The success of a multimedia platform often depends on the quality of its content. Therefore, there are numerous tools for content management, such as manual or automatic moderation to identify offensive content, copyright infringements, or automatic/manual processing of uploaded content. One of the methods of automatically enhancing content is silence trimming.
The task of isolating voice or sounds is quite challenging. In this article, we will explain how we explored solutions for this challenge during the development of our projects, the BlaBlaPlay voice chat, and how to implement it in your iOS application.
[Theory] When do we need silence trimming?
For instance, you might have an audio file with segments where the volume is too low for human perception. In such cases, you may want to remove these segments from the file. Or, when recording an audio message, you might have some silent moments in the beginning while gathering your thoughts. To avoid rewinding through several seconds of silence repeatedly, it’s easier to trim them out. There are many similar cases, but the conclusion is the same—silence trimming improves the content and its perception quality.
We can implement it in different ways using various tools. Initially, we can identify two main groups of tools:
1. Manual removal—any audio editor has a basic function to select a segment for deletion or retention.
2. Automatic removal—these tools use auxiliary technologies to achieve the desired result. Let’s explore them in more detail.
[Theory] Automatic methods of silence detection
There are various methods, and the choice depends on the specific task faced by the developer. This is mainly because some tools allow isolating only the voice from the audio stream, while others work with both voice and background noises.

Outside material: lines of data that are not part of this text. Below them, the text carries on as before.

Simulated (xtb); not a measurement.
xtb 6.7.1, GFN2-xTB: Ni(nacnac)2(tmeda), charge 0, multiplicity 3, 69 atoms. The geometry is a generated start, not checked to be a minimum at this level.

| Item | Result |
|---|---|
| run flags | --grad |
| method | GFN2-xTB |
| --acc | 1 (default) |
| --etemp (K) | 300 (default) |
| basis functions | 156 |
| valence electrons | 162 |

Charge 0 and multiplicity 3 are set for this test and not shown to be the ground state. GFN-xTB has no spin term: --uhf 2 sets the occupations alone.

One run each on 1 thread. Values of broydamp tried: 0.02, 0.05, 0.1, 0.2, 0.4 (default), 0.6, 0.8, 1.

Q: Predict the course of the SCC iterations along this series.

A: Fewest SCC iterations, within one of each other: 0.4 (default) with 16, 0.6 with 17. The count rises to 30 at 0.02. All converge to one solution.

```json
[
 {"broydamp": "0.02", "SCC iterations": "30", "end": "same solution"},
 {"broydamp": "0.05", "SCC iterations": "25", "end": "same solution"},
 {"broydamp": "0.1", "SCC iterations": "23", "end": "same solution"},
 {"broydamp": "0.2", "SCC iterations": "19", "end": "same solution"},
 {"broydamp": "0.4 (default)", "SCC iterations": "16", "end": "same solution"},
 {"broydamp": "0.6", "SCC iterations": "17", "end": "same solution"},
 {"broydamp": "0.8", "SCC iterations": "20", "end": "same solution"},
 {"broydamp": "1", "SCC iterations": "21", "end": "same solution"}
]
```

Detection based on sound level
Detection based on the sound level, or more precisely, its value, is the simplest and quickest method to implement. Therefore, it can be used for real-time audio streaming to identify silence. However, it is also the least accurate and fragile method of silence detection. The technology is straightforward:
1. Set a constant value in decibels, approximately equal to the threshold of human audibility.
2. Anything below this threshold is automatically considered silence and subject to trimming.
This method is suitable only when we need to identify absolute silence, and there’s no need to detect voice or any other background noises. Since absolute silence is rare, this method is not quite effective. Consequently, we can only use it for indicating the presence or absence of sound, not for processing silence.
Isolating voice from the audio stream
This approach works the opposite way—if there is speech, there is no silence.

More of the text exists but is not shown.